Solution? Gas Checks!

The solution lies in using copper gas checks for over-powder and over-shot cards, but there’s a hitch. Gas checks for .45 Colt are 0.460" diameter. Brand-new factory brass is usually 0.474" outside diameter, which means about 0.454" inside at the mouth, then tapering still smaller toward the base of the case as it thickens inside. So how can this work? The secrets are to use a 0.439" diameter .44 caliber gas check for the over-powder card, and to push those 0.460" gas checks through a Lee 0.452" bullet sizer for the overshot cards.

Grins finally arrived on the scene with Load #13. It consists of using fired cases trimmed to 1.270" and resized in a die that leaves them 0.475" in diameter, then generously neck flared. Power comes from six grains of Unique topped with the .44 gas check, cup side up. Using 180 grains of #12 shot leaves a 0.452" gas check 0.035"–0.040" below the top of the flared case mouth, cup side down. This ensures crimping doesn’t compress the powder charge, which is dangerous with pistol powders.

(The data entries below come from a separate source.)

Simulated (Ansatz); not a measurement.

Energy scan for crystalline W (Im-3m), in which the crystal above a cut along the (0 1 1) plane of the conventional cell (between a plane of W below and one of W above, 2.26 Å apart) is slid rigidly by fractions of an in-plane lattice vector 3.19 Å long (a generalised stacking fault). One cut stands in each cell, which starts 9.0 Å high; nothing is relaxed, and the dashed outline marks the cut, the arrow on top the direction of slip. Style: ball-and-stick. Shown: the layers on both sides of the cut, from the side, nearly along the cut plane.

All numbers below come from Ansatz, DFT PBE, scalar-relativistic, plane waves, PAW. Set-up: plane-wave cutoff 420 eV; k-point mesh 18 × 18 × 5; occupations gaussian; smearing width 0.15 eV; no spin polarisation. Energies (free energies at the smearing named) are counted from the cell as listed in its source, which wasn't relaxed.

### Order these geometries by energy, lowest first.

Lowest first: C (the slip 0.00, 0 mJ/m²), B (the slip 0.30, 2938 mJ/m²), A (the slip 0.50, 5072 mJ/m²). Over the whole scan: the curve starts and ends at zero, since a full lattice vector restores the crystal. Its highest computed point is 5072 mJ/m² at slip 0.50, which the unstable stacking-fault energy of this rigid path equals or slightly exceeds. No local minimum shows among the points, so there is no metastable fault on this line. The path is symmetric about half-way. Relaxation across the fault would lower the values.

Using a Hornady die, a roll crimp that reduces case mouth size to 0.405"–0.410" holds everything in place. A faint shot rattle assures me I haven’t compressed the powder charge. To me, it’s the near-perfect home-made .45 Colt shotshell. The imperfection is I’m probably going to get significant barrel leading from the soft lead shot. However, Kano Kroil does an excellent job of floating this stuff loose.